Limited partners assume a lower risk than general partners, and their liabilities cannot exceed their invested capital. However, they cannot withdraw their capital on demand - a common condition is requiring limited partners to commit their capital until the project is completed. This ensures that general partners are not left without funding halfway through the project.
In this aspect, real estate development is very different from investing in the stock market, where stock can be bought or sold at any time. Since limited partners have no management responsibilities, they can earn profits even if they lack experience in real estate development.
The business agreement must clearly all legal and financial aspects of the project.

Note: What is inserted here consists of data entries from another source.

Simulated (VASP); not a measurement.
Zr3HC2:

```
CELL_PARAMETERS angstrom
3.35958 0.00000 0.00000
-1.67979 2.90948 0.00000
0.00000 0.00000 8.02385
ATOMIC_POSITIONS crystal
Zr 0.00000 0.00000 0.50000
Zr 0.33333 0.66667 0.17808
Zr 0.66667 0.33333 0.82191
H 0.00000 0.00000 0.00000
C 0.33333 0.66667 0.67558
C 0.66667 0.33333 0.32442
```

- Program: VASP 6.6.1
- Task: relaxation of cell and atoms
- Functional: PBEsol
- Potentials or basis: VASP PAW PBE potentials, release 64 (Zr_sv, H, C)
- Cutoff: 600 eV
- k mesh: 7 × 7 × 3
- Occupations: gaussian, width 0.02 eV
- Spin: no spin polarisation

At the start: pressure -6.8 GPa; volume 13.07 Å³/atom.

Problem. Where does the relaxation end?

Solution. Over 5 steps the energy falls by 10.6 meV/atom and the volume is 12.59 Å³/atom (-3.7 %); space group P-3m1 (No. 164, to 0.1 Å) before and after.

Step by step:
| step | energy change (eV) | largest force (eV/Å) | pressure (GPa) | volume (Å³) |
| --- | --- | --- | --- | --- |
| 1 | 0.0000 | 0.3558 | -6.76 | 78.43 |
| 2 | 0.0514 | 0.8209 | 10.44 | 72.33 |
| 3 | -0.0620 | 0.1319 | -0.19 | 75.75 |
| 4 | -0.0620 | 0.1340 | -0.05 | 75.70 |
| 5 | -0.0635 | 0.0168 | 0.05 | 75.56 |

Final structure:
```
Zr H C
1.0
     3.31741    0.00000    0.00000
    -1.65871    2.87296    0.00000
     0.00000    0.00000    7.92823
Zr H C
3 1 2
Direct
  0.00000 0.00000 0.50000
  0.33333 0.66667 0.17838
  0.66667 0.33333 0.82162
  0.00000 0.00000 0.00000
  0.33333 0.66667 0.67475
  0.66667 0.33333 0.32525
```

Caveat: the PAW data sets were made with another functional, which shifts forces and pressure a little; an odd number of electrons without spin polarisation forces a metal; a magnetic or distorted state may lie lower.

Starting a Real Estate Project
Creating a business agreement between general partners and limited partners is just one of the steps for a successful real estate project. Developers and investors must also make sure the following requirements are met:
- Planning the project and defining its scope
- Due diligence: When purchasing land or an existing building, developers must check if the property has legal, environmental, or financial issues.
- Meeting local regulations: building codes, zoning rules, environmental requirements, project approval, construction permits, etc.
- Hiring all services needed during the project: architects, engineering firms, general contractors, legal services, accounting, etc.
- Securing enough financing to complete the project according to the scope and plan.
- Marketing and sales.
The project developer often brings some of the skills required. For example, many large contractors enter the development business to take advantage of their construction expertise. A project can also have many general partners who bring complementary skills.
Forming an LLC
In addition to creating a general or limited partnership, business partners in real estate projects also have the option of forming a limited liability company (LLC). An LLC is a legal entity that insulates its members—and their assets—from personal liability for judgments against or debts incurred by the LLC. Just like they can under a partnership structure, real estate developers may create separate LLCs for each project to safeguard against cross-liability that originates from other projects.
The LLC structure shields its members from personal liability, offers tax flexibility, and does not require the same stringent formalities as a corporate structure.
When forming an LLC, be sure to:
- Comply with your state’s LLC formation regulations and requirements.
- File the “Articles of Organization” with your Secretary of State.
- Choose a distinctive name for your LLC.
- Compose an LLC Operating Agreement, which defines aspects such as your LLC members’ obligations and rights, sets out how your LLC will be governed and organized, and details the dissolution process.
- Determine whether your state requires you to publish in local newspapers a notice of your intent to establish an LLC.
- Apply for and obtain an LLC EIN number through the IRS.
By combining effective construction management with an adequate legal structure, risk can be minimized in the real estate development business.